Those who advocate this stance say that the only two indicators that matter are oil and property, and you can see their point. The Dubai Financial Market is tiny in comparison to the oil market. So far in December, the total value of shares traded on DFM in a very busy month has been Dh17 billion, a eye-blink for a crude broker.

The real estate market is not so big, of course, but it reaches far further into the everyday lives of citizens and residents, and has the ability – as was demonstrated cruelly in 2009 – to affect everything else if it goes wrong.

In contrast, apart from a few shock headlines, most people outside financial circles would hardly have noticed the swings of the DFM over recent weeks. Equity markets are certainly important, and play a central role in the growing financial sector in Dubai, but they do not have the same potential to spark crisis as oil and property.

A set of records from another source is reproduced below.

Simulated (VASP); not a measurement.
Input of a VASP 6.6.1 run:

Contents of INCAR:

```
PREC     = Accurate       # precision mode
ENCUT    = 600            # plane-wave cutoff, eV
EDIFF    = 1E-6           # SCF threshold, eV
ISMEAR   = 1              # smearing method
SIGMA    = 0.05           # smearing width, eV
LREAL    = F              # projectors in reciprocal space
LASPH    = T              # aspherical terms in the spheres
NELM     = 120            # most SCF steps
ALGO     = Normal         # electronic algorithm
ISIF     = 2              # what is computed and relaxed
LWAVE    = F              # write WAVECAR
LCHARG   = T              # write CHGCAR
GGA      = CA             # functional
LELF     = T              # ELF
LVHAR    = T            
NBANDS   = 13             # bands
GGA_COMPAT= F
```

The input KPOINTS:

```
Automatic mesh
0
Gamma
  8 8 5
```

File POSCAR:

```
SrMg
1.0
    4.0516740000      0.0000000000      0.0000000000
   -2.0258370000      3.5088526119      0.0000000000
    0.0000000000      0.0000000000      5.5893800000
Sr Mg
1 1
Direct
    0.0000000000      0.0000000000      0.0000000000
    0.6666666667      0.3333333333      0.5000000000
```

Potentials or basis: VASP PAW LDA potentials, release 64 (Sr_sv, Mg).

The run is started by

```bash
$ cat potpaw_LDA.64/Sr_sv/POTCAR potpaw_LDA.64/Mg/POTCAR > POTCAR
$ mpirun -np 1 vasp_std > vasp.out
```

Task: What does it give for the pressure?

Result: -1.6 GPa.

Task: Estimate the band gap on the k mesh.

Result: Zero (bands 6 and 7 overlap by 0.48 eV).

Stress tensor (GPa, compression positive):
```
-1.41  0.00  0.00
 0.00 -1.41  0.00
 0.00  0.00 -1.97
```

Only in one extreme example has a fall in stock market prices and the oil price been followed by a collapse in property values and a general financial crisis, and that was in 2008-9. The DFM index peaked and began falling in late 2008, and nine months or so property prices began the slide all the way down to losses of as much as 60 per cent. Oil also fell dramatically, to near $40 a barrel by the end of the year.

However, that was against the backdrop of a global financial crisis unseen for more than 70 years and fears of a world recession, which as it turned out was very short-lived.

Those macro-factors are not present today. Sure, there are reasons to be cautious about global markets in 2015, with Russia, China and Europe the main clouds on the horizon. But these geopolitical risks are outside the control of Dubai policy-makers.

Despite the fact Dubai depends on oil for only a very small fraction of its income, the recent fall has the potential to worry the emirate, and its property market, in several ways. The removal of the “feel good factor”, the absence of property buyers from countries like Saudi Arabia and Russia, much more reliant on oil, and the tighter terms international financiers might offer Dubai proper developers.

Property prices in Dubai were beginning to flat-line well before the plunge in oil. Some experts believe they slipped by a few percentage points over the summer and autumn as new supply came on stream. The effect of recent falls in property prices will probably not be seen until early next year.

But it does not feel like 2009 all over again. With a series of measures introduced after that crash, the government has succeeded in virtually stamping out “flipping” altogether, and finance is harder to raise for speculative property buyers.

There is a lot of new supply coming on stream, but with the population forecast to grow by 50 per cent between now and 2020 there is also steady long-term flow of genuine demand to soak it all up.

Certainly buyers from oil-exporting countries whose livelihood is directly pegged to oil will be more cautious about where they invest, but the oil price fall has the effect of increasing the wealth of the majority of the world, who are oil consumers. Chinese, Indians and Europeans will be able to compensate for any shortfall in Saudi and Russian buyers.

In contrast to Dubai’s fevered equity markets, the real estate markets just seem more mature and better planned than at any time since foreigners were first allowed to buy in 2002. A couple of years of gentle growth would be a good thing.

External shocks – like the oil price – have the potential to throw even the best laid plans out of kilter, but policymakers should feel confident that they have done the best they can to ensure real estate does not again spark a systemic crisis.